But none of those neighborhoods are near this area. This was junkyards, taxi garages, some city facilities, and hookers. The fact that it was so fallow is why there's been so much high rise development nearby. Developers could get land relatively cheap.
And there were a lot of abandoned warehouses and factories. As for people living there, there was the Queensbridge projects. You're right this is a major improvement. I lived in Jackson Heights, were I was born and I remember the old, decayed, post industrial LIC.
You have a strange and dysfunctional definition of rape. This project will be a huge benefit to the city. It's taking an underutilized piece of land, and generating a huge amount of economic growth.
I remember when Queens was a post industrial wasteland. Not far from where this project is going was hooked central. This is a huge improvement.
Are you purposefully doing this? No, that is not how all bidding works. What you’re talking about is one of many systems and it’s not clear how you came to believe that’s how this process works. No one is saying that didn’t happen, but there is no evidence to point to that it’s true in this case. You’ve left this at basically saying something you don’t actually know but are comfortable just spouting at random regardless of whether or not you can show it to be true. You call that an explanation? You’ve essentially just made **** up and then pointed at yourself for proof.
You seem to be pretty worked up over this. You want evidence this and evidence that. How about you provide evidence to the contrary? Otherwise, you are just as full of it.
NYC has two major universities and a number of smaller collerges. As I think I said before, this project is yards from the Cornell tech campus (as the crow flies. There's a river in the way.) I bet that was a big factor.
BTW,, in the hoopla over Amazon, did anyone notice that Google announced a major expansion downtown. They're putting 8,000 people into the St. John's Terminal redevelopment project. Tech I NYC is really starting to reach critical mass.
Curious, but would it be a good idea for the state to consider high speed rail to other parts of the state to help eleviate any housing stress that will occur with the location of Amazon to the city or would this just shift the “stress” in terms of infrastructure for such a project?
^ More transportation connectivity is always good thing. Problem is New York (both city and state) don't know how to build rail efficiently and cost effectively anymore. Everything is crazy expensive and take forever.

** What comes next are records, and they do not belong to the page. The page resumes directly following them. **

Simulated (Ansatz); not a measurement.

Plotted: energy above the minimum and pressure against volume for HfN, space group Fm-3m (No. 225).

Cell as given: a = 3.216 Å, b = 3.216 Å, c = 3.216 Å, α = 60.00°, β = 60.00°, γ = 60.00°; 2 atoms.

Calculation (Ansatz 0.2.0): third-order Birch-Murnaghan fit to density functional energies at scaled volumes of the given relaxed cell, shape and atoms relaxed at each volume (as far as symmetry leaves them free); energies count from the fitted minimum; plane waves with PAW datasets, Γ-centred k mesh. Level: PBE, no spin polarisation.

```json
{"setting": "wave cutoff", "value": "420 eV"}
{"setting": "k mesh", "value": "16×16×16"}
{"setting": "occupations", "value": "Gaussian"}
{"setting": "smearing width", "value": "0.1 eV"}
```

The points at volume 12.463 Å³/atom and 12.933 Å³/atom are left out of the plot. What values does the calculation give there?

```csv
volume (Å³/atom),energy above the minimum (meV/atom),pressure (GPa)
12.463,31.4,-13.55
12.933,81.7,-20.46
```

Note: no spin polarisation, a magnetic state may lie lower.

That money would be better spent replacing the signal system on the subways, so that their capacity could be increased. That would be a bigger and much fast help (if the MTA could get it's head out of its a$$.)
Quote:
Originally Posted by ckhthankgod
Curious, but would it be a good idea for the state to consider high speed rail to other parts of the state to help eleviate any housing stress that will occur with the location of Amazon to the city or would this just shift the “stress” in terms of infrastructure for such a project?
Curious, but would it be a good idea for the state to consider high speed rail to other parts of the state to help eleviate any housing stress that will occur with the location of Amazon to the city or would this just shift the “stress” in terms of infrastructure for such a project?
Their has been talk of high speed rail between Boston and DC which stops in nyc and Philly. Boswash high-speed rail will come in handy for the northeast region. Sadly America is way behind high-speed rail. Even in California high-speed rail project can't get off the ground.
Access to a skilled labor pool with experience in different domains. In Seattle, they were siphoning tech talent from Microsoft. In NYC, they can dip into a much more versatile labor pool. You not only have a lot of tech talent, but you have finance, marketing, media, etc.
Quote:
Originally Posted by BugsyPal
They've pretty much drained the talent pool/expanded or whatever all they can in Seattle and California. For all that success Amazon is being dogged by SJW/liberal democrat politicians and others in both those states about "inequality" and so forth on many levels, social, income.....
It also makes sense from a business point of view not to put all one's eggs into one basket.
Spreading things around allows Amazon (or any other large corporation) to get local politicians to line up and kiss the ring. Just look how many governors and other local politicians were getting on their knees to Jeff Bezos in hopes of wooing Amazon to their area.
A lot of IT is already done overseas. Their AP is done overseas, Item set-up is automated and any questions are answered overseas via Vendor Central, their ordering system is either done via vendor central or orders are transmitted via an EDI850.
I doubt that they need such a big space or that they will hire 25K in people. The site runs pretty smoothly with the current staff. I can see them in 10 years having to downsize.